When news of the bombing broke early in the afternoon, celebratory gunfire broke out in Tripoli, Lebanon’s second-largest city, where a majority of the population are Sunni Muslims who support the Syrian opposition. There was so much gunfire that the bullets falling from the sky killed one person and injured nine others, according to a Lebanese security official who spoke on the condition of anonymity because of the sensitivity of the matter.

Thousands of Syrian refugees have also moved to Tripoli in the past year, ramping up tensions with the small community of Alawites who also live in the city. Clashes in recent months between Alawites in the neighborhood of Jabal Mohsen and Sunnis in the neighboring district of Bab Tabbaneh have left more than 20 people dead.

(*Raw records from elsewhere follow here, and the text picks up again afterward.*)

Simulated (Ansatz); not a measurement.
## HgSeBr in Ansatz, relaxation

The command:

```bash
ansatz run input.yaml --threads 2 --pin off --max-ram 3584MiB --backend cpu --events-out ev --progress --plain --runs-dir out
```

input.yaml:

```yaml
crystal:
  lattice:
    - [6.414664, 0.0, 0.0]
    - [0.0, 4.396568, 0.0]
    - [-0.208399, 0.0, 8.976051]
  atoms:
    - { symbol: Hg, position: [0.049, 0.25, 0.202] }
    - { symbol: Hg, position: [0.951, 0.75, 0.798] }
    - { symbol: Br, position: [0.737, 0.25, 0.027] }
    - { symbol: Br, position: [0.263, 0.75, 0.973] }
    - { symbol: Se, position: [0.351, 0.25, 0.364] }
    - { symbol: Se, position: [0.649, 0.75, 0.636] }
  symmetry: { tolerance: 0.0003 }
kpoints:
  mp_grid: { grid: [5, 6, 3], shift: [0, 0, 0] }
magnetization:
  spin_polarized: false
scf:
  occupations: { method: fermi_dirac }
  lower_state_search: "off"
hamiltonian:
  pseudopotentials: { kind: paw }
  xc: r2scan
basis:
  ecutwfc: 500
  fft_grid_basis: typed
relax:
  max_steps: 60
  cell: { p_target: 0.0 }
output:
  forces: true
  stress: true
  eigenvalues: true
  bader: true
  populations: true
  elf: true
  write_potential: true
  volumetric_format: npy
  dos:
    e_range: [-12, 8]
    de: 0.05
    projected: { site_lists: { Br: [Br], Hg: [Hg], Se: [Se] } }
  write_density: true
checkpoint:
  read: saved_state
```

Ali Fouda, a spokesman for the Arab Democratic Party, the largest Alawite party in Lebanon, said the celebratory gunfire on Wednesday turned ugly. “They fired on Jabal Mohsen and wounded a child, a woman and a young man,” he said.

On Wednesday night, Hasan Nasrallah, the leader of Hezbollah, the party that is widely viewed as a proxy for the Syrian government in Lebanon, gave a speech commemorating the 2006 war with Israel and commented on the attack in Damascus.

“Today we tell the martyr leaders of Syria that the resistance is grateful for their support,” he said. “They were our colleagues in arms and our comrades in our conflict with the Israeli enemy. This army still has the capability and determination to continue and defeat all conspiracies.”

Nasrallah rounded out his speech by asking his supporters to remain calm and not respond to sectarian provocation.

“I call on the people of the resistance to be calm and tolerant,” he said. “If you hear bad words — and you will — be tolerant, because they all know that we give our souls, children and families for our country.”